Home
Memoirs of a Gamer
Movies I watched
Guidebook
Links
the Lobdegg's Comprehensive Guidebook to DOS Programming
Chapter 1 - Introduction
Section 1: Intel Assembly
Introduction
This section is not intended to be comprehensive, rather as a
starter for newbies into the world of Intel Assembly. The information
here will therefore never be complete and should be expanded upon
with other texts. This will also primarily only focus on the
capabilities of the original 8086 itself, and thus ignore most
of the expansions to the instruction set that have been added
in subsequent generations of the '86 series of microprocessors.
The Registers
32 bit registers added for reference as 32 bit assembly can be paired with 32 bit C
projects in Open Watcom. This guide will attempt to offer code that works in both
16 bit land and 32 bit land.
Basic Operations
Although for the most part the 4 primary registers and their 8 half registers
are referred to as general purpose registers, they do have some special
usages, as specified below.
AX - Accumulator
The Accumulator is used as a primary for several advanced math functions,
like MUL and DIV. There are also special bytecodes for adding something to
AX. Using AX in order to use these versions of ADD and SUB can produce
slightly more efficient programs when applicable.
BX - Base
The Base can be used as a general purpose pointer. Unlike SI/DI and SP/BP whose purposes
and uses in memory can be very use specific, when BX is used as an address, it's expected
to be any conceivable place without restrictions of purpose.
CX - Counter
The Counter register is used by the loop instruction, which will auto decrement it
and then jump if the increment caused the zero flag to be clear.
DX - Data
Certain math instructions will pair AX with DX, such as MUL and DIV which uses
DX to extend AX to twice the bit depth in the case of MUL or to place the remainder
in the case of DIV.
The "String" Functions
The 8086 and subsequent chips support a series of instructions referred to as
String Instructions. An incomplete list would be movsb, lodsb, stosb, cmpsb,
and so on. The last letter in the instruction name is the bit width desired.
- 'b' for bytes (8 bits)
- 'w' for words (16 bits)
- 'd' for double words (32 bits)
In newer assemblers the letter 'd' for 32 bit transactions has been replaced by
'l' for long, an old term for 32 bit integers.
SI - Source Index
The Source Index register is used primarily by the string functions as
the offset to the DS register to create a source address.
DI - Destination Index
The Destination Index register is used primarily by the string functions as
the offset to the ES register to create a destination address.

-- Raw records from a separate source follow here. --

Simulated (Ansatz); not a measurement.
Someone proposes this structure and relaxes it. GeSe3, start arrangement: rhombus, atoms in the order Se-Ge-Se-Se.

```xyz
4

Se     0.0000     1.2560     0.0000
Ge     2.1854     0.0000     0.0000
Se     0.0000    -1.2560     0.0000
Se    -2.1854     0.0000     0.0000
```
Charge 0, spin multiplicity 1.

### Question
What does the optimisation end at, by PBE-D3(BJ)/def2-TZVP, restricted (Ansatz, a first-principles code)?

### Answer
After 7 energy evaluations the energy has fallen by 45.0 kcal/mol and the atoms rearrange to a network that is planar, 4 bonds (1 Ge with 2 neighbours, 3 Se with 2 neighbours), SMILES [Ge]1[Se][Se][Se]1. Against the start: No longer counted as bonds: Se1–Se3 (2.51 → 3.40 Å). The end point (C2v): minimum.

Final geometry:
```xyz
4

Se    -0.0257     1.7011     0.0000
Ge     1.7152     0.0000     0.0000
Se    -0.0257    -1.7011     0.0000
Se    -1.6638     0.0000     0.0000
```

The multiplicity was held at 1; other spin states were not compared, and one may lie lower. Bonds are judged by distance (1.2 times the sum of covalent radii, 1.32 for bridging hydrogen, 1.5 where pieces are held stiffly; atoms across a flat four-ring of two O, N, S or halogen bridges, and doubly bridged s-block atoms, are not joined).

You might be wondering why these are referred to as "String" instructions. Generally
strings are what we call arbitrarily lengthed arrays of characters, like "Hello, world!"
Well that's what these instructions are designed for, arbitrary lengthed chunks of data.
To automatically loop over an entire block of data to either copy it, set it to an initial
value, or even compare it against another block of data, just use the prefix command "rep"
to the line and set CX to the number of iterations and the processor will loop that single
instruction until CX equals 0.
The Stack
In general, computer memory is split into two logical blocks by programmers:
the Heap and the Stack. The Heap grows up from the bottom of memory and the
Stack grows down. The Heap is used for long term memory allocation, and the
Stack is used for short term data storage, often times storing values for
only a handful of instructions before the data is popped off the Stack back
into use by one of our registers.
SP - Stack Pointer
The address composed by SS:SP points to the current location for
the stack. When something is pushed to the stack, SP will decrease,
and pops will increment the stack.
Note: Push and Pop must be on a piece of data that is a multiple
of 16 bits wide. So for 8 bit pushes, either expand the value to 16 bits
or pack 2 8 bit values into a single push/pop combo.
BP - Base Pointer
In order to maintain an easy framework for functions to track where their
stack space starts, the Base Pointer exists to store the Stack Pointer.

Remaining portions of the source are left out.